Autoencoder Asset Pricing Models
Gu, Kelly, and Xiu
Motivation
- The IPCA model (a latent factor conditional asset pricing model) is powerful.
- However, it assumes the factor exposures are a linear function of the covariates.
- Existing literature suggests their relationship might be nonlinear.
Objective
- Create a nonlinear version of IPCA using autoencoders
Results
- Reduces out-of-sample pricing errors (predictive \(R^2\))
- Imposes economic restriction of no-arbitrage (no intercept)
Background
A model of returns
\[r_{i,t+1}=\alpha_{i,t}+\beta'_{i,t}f_{t+1}+\epsilon_{i,t+1}\]
- \(r_{i,t+1}\): return for stock \(i\) at time \(t+1\)
- \(f_{t+1}\): systemic risk factors at time \(t+1\)
- \(\beta'_{i,t}\): exposure of stock \(i\) at \(t+1\) to systemic risk factors
- \(\alpha_{i,t}\): intercept term (perhaps set to 0)
- \(\epsilon_{i,t+1}\): error
A model of returns
\[r_{i,t+1}=\alpha_{i,t}+\beta'_{i,t}f_{t+1}+\epsilon_{i,t+1}\]
-
\(f_{t+1}\): systemic risk factors at time \(t+1\)
- These are the "factors" in a factor model
- Systemwide: no \(i\) subscript
- Can be pre-specified or latent
- We will use latent factors
IPCA
- From "Characteristics are covariances" by KPS
- Idea: characteristics proxy for exposure to risk factors
- Momentum, volatility, bid-ask spread
- Conditional exposures: \(\beta(z_{i,t})'=z'_{i,t}\Gamma_\beta\)
- \(z_{i,t}\): vector of characteristics of asset \(i\)
IPCA
- Provides robust interpretation of returns
- If characteristics proxy for risk factors, then \(\beta\neq 0\) and \(\alpha=0\)

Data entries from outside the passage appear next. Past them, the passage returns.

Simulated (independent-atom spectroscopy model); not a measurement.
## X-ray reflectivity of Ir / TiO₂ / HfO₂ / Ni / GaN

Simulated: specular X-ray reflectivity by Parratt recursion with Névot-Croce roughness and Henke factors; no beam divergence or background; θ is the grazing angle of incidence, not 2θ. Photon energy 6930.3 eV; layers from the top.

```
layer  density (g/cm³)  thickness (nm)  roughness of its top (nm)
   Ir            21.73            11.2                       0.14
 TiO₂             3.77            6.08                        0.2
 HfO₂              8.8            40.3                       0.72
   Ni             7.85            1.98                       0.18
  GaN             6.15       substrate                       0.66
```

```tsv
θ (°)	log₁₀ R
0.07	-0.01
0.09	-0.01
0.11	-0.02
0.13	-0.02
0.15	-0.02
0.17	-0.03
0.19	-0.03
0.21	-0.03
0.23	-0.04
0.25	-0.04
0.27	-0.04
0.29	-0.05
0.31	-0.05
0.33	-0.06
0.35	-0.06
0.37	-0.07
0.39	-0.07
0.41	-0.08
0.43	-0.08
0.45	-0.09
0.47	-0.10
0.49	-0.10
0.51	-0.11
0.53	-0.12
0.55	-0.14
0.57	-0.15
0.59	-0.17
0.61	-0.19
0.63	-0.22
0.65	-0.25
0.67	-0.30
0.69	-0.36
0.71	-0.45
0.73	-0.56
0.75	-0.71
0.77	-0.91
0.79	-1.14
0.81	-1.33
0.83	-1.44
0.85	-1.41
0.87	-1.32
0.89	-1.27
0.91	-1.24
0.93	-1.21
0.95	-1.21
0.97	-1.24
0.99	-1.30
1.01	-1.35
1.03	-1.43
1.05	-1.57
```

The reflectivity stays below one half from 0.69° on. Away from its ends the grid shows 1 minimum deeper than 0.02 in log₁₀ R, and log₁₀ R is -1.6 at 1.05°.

- If not, then characteristics can be used for compensation without risk, so \(\beta=0\) and \(\alpha\neq 0\)
- This is an "anomaly" (arbitrage)
IPCA Analysis
- \(R^2_{total}\): fraction of variance in \(r_{t+1}\) explained by \(\hat{\beta}_{i,t}'\hat{f}_{t+1}\)
- Ability of model to explained realized variation in returns (systemic risks)
IPCA Analysis
- \(R^2_{predictive}\): fraction of variance in \(r_{t+1}\) explained by \(\hat{\beta}_{i,t}'\hat{\lambda}\)
- \(\hat\lambda\): vector of estimated risk factor prices
- \(\hat{\beta}_{i,t}'\hat{\lambda}\): model-based conditional expected return on asset \(i\) given \(t\) information
- Measures the accuracy of model-implied conditional expected returns
- Ability to describe differences in average returns (risk compensation).
IPCA Results
- Achieves similar \(R^2_{total}\) to Fama-French (in sample)
- Better \(R^2_{total}\) out of sample
- More than double Fama-French in \(R^2_{predicitve}\)
-
\(\alpha\) usually insignificant from zero for 5-factor
- If significant, returns are small
Autoencoders
- Neural network for dimension reduction
- Output layer is the same as input layer
- Hidden layer(s) have fewer neurons

New Model
Conditional Autoencoder
- Covariates improve estimates of factor loadings and latent factors
- Design new neural network structure by augmenting a standard autoencoder to incorporate covariates
- \(r_{i,t}=\beta'_{i,t-1}f_t+u_{i,t}\)
Conditional Autoencoder

Beta (left side)
- Neural network to compute betas:
z^{(0)}_{i,t-1} = z_{i,t-1} \\
z^{(l)}_{i,t-1} = g\left(b^{(l-1)}+W^{(l-1)}z^{(l-1)}_{i,t-1}\right),\quad l-1,\dots,L_\beta \\
\beta_{i,t-1}=b^{(L_\beta)}+W^{(L_\beta)}z^{(L_\beta)}_{i,t-1}
Factor (right side)
- Neural network to compute betas:
r^{(0)}_{t} = r_t \\
r^{(l)}_t = \widetilde g\left(\widetilde b^{(l-1)}+\widetilde W^{(l-1)}r^{(l-1)}_t\right),\quad l-1,\dots,L_f \\
f_t=\widetilde b^{(L_f)}+\widetilde W^{(L_f)}r_t^{(L_f)}
- \(L_f=1\)
- This makes the factors interpretable as portfolios
Factor (right side)
- Difficult to use full cross section of individual stock returns
- Many weight parameters: 30,000 firms, 720 months
- Panel is unbalanced: only 6,000 stocks/month
- Solution: initialize network with set of portfolios
- \(x_t=(Z'_{t-1}Z_{t-1})^{-1}Z_{t-1}r_t\)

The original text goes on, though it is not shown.